Since word got out about Vick’s appearances at the famed book retailer’s locations, the company’s Facebook page has been flooded with incendiary comments about the Philadelphia Eagles player.  Many postings protested Vick’s appearances as they spewed their aversion toward him.  Some comments have been flagged by the authorities who are taking the “credible threats of violence” very seriously.

According to Philadelphia Magazine, vicious comments such as the following excerpts have littered the retailer’s social media page:

“I would go there to slit your throat knowing how you treat animals.”

“hope your kids don’t fall in a pool with a battery.”

“I would snap your neck if I met you, your [sic] a piece of trash.”

Vick became a kind of dart board for animal lovers everywhere when in 2007, he and three cohorts were charged with operating an unlawful interstate dog fighting venture.  The gridiron player was accused of financing the operation, directly participating in dog fights and executions and handling thousands of dollars in related gambling activities. Law enforcement discovered that dogs had been abused and those who did not perform well were hung or drowned. Vick was eventually sentenced to 23 months in a federal prison for running the “cruel and inhumane” dog-fighting ring and lying about it.
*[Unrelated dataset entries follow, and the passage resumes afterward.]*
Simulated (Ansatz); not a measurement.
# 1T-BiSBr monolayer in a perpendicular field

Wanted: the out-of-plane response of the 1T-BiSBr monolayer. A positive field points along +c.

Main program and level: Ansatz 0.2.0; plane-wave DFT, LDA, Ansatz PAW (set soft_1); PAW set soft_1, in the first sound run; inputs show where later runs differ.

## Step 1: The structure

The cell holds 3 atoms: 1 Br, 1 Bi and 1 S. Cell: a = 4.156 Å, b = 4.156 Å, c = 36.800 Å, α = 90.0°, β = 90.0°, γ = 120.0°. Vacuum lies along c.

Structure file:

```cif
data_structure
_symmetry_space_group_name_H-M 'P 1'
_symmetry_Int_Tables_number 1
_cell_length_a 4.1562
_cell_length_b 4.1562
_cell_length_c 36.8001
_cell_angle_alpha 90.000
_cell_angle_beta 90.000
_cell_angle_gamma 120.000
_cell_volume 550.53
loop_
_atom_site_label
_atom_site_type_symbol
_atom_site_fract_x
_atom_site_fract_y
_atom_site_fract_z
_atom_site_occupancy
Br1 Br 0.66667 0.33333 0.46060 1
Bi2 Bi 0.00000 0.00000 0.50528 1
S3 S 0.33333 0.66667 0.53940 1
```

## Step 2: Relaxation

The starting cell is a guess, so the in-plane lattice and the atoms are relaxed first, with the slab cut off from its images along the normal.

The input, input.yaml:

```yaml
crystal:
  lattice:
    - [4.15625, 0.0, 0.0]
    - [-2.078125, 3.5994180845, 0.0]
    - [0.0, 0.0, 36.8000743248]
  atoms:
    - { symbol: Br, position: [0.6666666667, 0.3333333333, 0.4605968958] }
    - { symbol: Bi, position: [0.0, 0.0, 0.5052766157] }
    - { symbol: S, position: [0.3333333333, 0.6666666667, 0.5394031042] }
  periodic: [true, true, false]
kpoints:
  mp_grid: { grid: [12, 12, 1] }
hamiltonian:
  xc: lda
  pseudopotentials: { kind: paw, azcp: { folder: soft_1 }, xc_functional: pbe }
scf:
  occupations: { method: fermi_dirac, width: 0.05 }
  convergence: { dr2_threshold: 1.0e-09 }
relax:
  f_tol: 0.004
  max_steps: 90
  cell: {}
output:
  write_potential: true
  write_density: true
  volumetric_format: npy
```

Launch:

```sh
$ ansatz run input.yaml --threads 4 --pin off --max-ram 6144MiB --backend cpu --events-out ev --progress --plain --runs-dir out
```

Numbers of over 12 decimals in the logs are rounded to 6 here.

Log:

Since his legal troubles and dog-hating image, Vick has tried to redeem himself by partnering with the Humane Society of the United States on an anti-dog-fighting promotion. He also became a dog owner again last October, after completing his probation and has taken steps to show that he will be a caring and responsible owner. He was even recently spotted at a Pet Smart in his area attending dog-training classes. What’s more, Vick released a public statement last October with regards to his newest and seemingly beloved four-legged family member:

I understand the strong emotions by some people about our family’s decision to care for a pet.  As a father, it is important to make sure my children develop a healthy relationship with animals. I want to ensure that my children establish a loving bond and treat all of God’s creatures with kindness and respect. Our pet is well cared for and loved as a member of our family. This is an opportunity to break the cycle. To that end, I will continue to honor my commitment to animal welfare and be an instrument of positive change.

According to Vick’s coaches and teammates, he has turned his life around and made good on his commitment to the caring and welfare of animals, but unfortunately, the haters won’t allow him to move forward.

We wish you well, Michael!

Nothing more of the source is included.